Two things petrify the general public when they think about it, the deepest parts of the ocean and outer space. However, the people behind the greatest achievements in space exploration scoffed in the face of fear.
The Miraculous Resolution of Apollo 13
Sometimes, the greatest achievements are not what you accomplish but how you manage adversity. There’s no greater example of that than the happenings surrounding Apollo 13.
Even before a calendar year passed, the U.S. wanted to return to the moon on Apollo 13. On April 11, 1970, the spacecraft soared through the sky with its crew aboard the shuttle, Fred Hayes, John Swigert, and James Lovell.
After two and a half days of smooth sailing, disaster struck when one of the oxygen tanks ruptured. What made matters worse was the rupture went undetected, even though it was faulty in a 1965 mission.
When there is a catastrophic event in space, the odds aren’t in your favor of returning to Earth in one piece. However, the fine folks at NASA spent six painstaking days conjuring up a plan utilizing the sun and the moon’s pull to safely position their makeshift lunar module for their plummet into the Pacific Ocean.
Let’s Play Two: The Reusable Spacecraft
Two years after Apollo 13, NASA shifted its attention to reusable spacecraft. Until then, each spacecraft could only take one flight, which was costly and unsustainable. A reusable spacecraft would save money for the indefinite missions it could go on.

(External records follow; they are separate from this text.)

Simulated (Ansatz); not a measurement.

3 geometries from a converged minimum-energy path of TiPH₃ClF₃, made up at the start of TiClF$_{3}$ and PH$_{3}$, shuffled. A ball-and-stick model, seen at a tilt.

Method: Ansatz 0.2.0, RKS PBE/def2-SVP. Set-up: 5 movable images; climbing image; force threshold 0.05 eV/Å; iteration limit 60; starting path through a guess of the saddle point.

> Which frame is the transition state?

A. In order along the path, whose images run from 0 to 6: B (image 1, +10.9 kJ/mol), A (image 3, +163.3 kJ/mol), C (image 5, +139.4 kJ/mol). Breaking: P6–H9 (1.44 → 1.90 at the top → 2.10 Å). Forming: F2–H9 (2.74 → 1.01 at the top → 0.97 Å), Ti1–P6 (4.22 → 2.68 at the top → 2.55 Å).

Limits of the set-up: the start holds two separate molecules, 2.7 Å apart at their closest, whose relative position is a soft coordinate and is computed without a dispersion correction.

Designing the spacecraft was the biggest obstacle to climb because most of the equipment on previous missions would disintegrate upon re-entry. But if the big brains at NASA could bring the crew from Apollo 13 home, surely they could figure out this conundrum. With ceramic tiles and custom-made sheet metal for aerospace that would absorb the heat effectively, the reusable spacecraft, Columbia, ascended toward the Cosmos in 1981. The space shuttle program’s 30-year history saw Columbia, Challenger, Discovery, Atlantis, and Endeavour take flight.
Maybe because of The Twilight Zone or War of the Worlds, we earthlings have a vested interest in what’s happening on Mars. So, we rightfully geeked out when Curiosity Rover touched ground on the red planet 140 million miles away.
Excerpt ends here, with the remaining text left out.